There was also widespread frustration that there was no consultation with those leading the individual business units and they were left dealing with thousands of disgruntled staff without any detail. There’s an alternate scenario which says Monsees was pushing the board for approval and when he finally got it, he had to move quickly to meet the pay cycle in the first week of December to get something through before Christmas to staff.
Whatever the case, it was another instance which pitted the group’s leadership against the leader and what they feel is an autocratic approach to Monsees’ transformation program.
Which gets us right back to the trigger for WPP’s move to take 100 per cent control. The findings of the 360 leadership, staff and client review was enough for WPP to strike. The price is cheap and if Monsees is facing as much internal resistance as the feverish speculation suggests, it’s an elegant out for WPP AUNZ’s board.
Many think WPP Global’s takeover of Australia and New Zealand is a done deal although it may have to up its 55c per share offer – yesterday it was trading at 58.5c.
If the deal transpires, the local operation will simply align to the global strategy under a country manager – WPP globally has its own transformation strategy in the wings with McKinsey at the helm.
In Australia, WPP needs talent and mojo. Once a dominant force, WPP AUNZ is now off the game versus rival holding companies here and they privately are rather chipper about the current state of play. With whatever transpires, competitors figure there’s at least another year before the company even starts to regain some competitiveness.

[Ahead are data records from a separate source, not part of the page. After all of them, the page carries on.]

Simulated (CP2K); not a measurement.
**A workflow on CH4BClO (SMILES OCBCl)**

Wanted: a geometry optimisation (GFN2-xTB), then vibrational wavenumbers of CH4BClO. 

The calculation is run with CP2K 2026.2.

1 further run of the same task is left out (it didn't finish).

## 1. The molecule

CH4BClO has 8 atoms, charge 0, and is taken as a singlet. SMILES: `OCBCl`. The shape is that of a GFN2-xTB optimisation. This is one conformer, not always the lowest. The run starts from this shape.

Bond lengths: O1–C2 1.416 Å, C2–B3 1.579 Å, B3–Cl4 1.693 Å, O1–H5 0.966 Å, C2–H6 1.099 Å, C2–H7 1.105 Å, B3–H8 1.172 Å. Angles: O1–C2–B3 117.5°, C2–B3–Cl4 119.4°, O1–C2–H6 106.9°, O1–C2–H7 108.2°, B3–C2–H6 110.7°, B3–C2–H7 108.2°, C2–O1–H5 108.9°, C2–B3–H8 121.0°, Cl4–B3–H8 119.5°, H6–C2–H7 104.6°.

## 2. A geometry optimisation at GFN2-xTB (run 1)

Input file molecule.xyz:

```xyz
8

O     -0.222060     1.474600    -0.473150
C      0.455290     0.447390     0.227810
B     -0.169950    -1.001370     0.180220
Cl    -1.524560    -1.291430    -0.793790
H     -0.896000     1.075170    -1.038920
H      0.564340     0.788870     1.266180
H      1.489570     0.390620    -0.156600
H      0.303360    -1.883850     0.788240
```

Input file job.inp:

Interestingly, Monsees is interested in staying on even if the takeover lands. In a conversation I had with him this week, he wouldn’t talk to any of the scenarios laid out here because of restrictions around WPP’s bid. But when asked if he would stay in Australia, he was unambiguous. “I love it here,” he said. A continued role at WPP AUNZ under WPP global control, however, is very unlikely to carry the $1.5m package he is on now running a listed company. That’s possibly a deal breaker but if Monsees’ intention is to stay put, no doubt he’s already thinking about other opportunities.
There are whispers of other big developments to emerge from WPP AUNZ in coming days and how the local board will respond to London’s offer remains to be seen. But whatever transpires, there’s still a truckload of grind to come if the once mighty WPP in Australia is to regain its mojo. Bring out the popcorn.